International carriers servicing Europe's airports are to be subject to a so-called "carbon tax" as part of the European Union's efforts to curb greenhouse gas emissions. Under the plan, each airline will have to pay a small fee per flight to offset emissions resulting from the flight. And naturally, this increased cost will be passed onto passengers.

The scheme has been in place since 2005 but has been expanded to include airlines. EU regulators are determined to impose the scheme on all airlines flying into its airspace, and a recent European Court of Justice verdict ruled international carriers must pay the carbon tax after a US carrier and airlines representative body there filed a suit.

The reality is that while the carbon tax is a European initiative, it runs contrary to a declaration of the United Nations International Civil Aviation Organisation to exempt international carriers from the carbon tax. Already, airlines in China and India have decided to opt out by withholding data needed to apply the carbon tax. This EU initiative seems to be little more than a revenue grab and is a blatant attempt to exercise extraterritorial jurisdiction on international carriers. Given the perilous state of many former legacy carriers in Europe, their aging fleets and their overburdening with red tape, this carbon tax seems untimely and inappropriate.

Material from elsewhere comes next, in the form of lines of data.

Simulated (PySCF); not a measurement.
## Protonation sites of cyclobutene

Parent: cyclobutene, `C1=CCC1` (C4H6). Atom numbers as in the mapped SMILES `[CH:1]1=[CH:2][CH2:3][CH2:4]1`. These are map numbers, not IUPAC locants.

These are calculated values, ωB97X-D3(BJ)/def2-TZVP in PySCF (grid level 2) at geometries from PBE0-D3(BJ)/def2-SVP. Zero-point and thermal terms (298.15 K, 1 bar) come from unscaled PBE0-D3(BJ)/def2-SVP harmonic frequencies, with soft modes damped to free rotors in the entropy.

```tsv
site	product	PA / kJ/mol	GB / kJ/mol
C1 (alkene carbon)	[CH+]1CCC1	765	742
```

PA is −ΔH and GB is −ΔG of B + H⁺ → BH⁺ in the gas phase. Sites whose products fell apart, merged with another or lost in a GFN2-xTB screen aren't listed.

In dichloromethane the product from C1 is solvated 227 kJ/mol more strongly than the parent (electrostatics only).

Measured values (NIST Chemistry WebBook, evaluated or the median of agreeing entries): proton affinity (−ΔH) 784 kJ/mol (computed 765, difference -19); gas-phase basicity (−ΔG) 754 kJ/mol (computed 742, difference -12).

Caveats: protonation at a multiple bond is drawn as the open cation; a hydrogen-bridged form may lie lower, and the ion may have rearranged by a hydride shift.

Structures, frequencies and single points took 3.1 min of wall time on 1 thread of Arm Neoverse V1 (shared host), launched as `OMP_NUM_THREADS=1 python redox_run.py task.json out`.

Gulf airlines have modern fleets, environmentally friendly aircraft with low carbon footprints. Having passengers on these aircraft pay carbon taxes to the European Union is a stretch. The European Union is acting in a unilateral fashion, going it alone in imposing the carbon tax. Given the global nature of aviation, it's simply more practical that all international carriers agree and act in unison in tackling greenhouse gases. The bureaucrats in Brussels need to go back to the drawing board and scrap their unilateral tax. This is an issue for the world's airline industry, not just those carriers in Europe.